2. (of the use or interpretation of an expression) intentionally or unintentionally odd or unusual.
Quotes
She also said, smiling subtly, that she used the word friends in a Pickwickian sense…I replied that I did not know what she meant; and she said to me…"My friends, there are no friends!"
-- Randall Jarrell, Pictures from an Institution, 1954
Origin
Pickwickian is derived from the name of the protagonist in Charles Dickens's novel The Posthumous Papers of the Pickwick Club, published serially from 1836–37. While Dickens was using the adjective Pickwickian in the 1930s, it took several more years before it caught on more widely.

Hate-Watching “Smash”

BY 



Being a television critic often means being wrong—only really, really slowly.

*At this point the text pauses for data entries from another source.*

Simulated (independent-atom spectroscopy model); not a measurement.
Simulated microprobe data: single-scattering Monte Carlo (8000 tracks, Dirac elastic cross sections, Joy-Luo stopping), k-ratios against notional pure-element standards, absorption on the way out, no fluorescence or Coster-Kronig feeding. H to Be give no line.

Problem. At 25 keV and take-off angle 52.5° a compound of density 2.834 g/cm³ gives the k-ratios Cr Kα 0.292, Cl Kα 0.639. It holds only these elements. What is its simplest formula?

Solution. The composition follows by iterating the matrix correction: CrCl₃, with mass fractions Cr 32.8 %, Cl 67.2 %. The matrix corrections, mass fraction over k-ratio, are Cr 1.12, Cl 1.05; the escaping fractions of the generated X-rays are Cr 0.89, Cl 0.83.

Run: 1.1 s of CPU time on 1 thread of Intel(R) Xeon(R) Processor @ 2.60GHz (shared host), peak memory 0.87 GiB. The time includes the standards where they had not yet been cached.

Shiny screeners arrive, harbingers of the new season, and you let folks know what looks promising. Then suddenly the Whitney-created show you loathedgets better, while the Whitney-created show you defended gets worse. Or you go through some psychic switcheroo and recognize the genius in a series that you’d severely underestimated. Or let’s say there’s a TV show with a terrible name like “Cougar Town,” and it gradually evolves into an enjoyable sitcom that should more logically be called “Drunk Friends,” and you feel a little sad about your two-thousand-word essay pegged to the first six episodes.
All of this is preamble to my acknowledgement that, while I stand by many of my opinions (“Luck,” dull; “The Good Wife,” excellent), there are times a critic makes a bad bet. Let’s quote from my gushy review of “Smash,” shall we?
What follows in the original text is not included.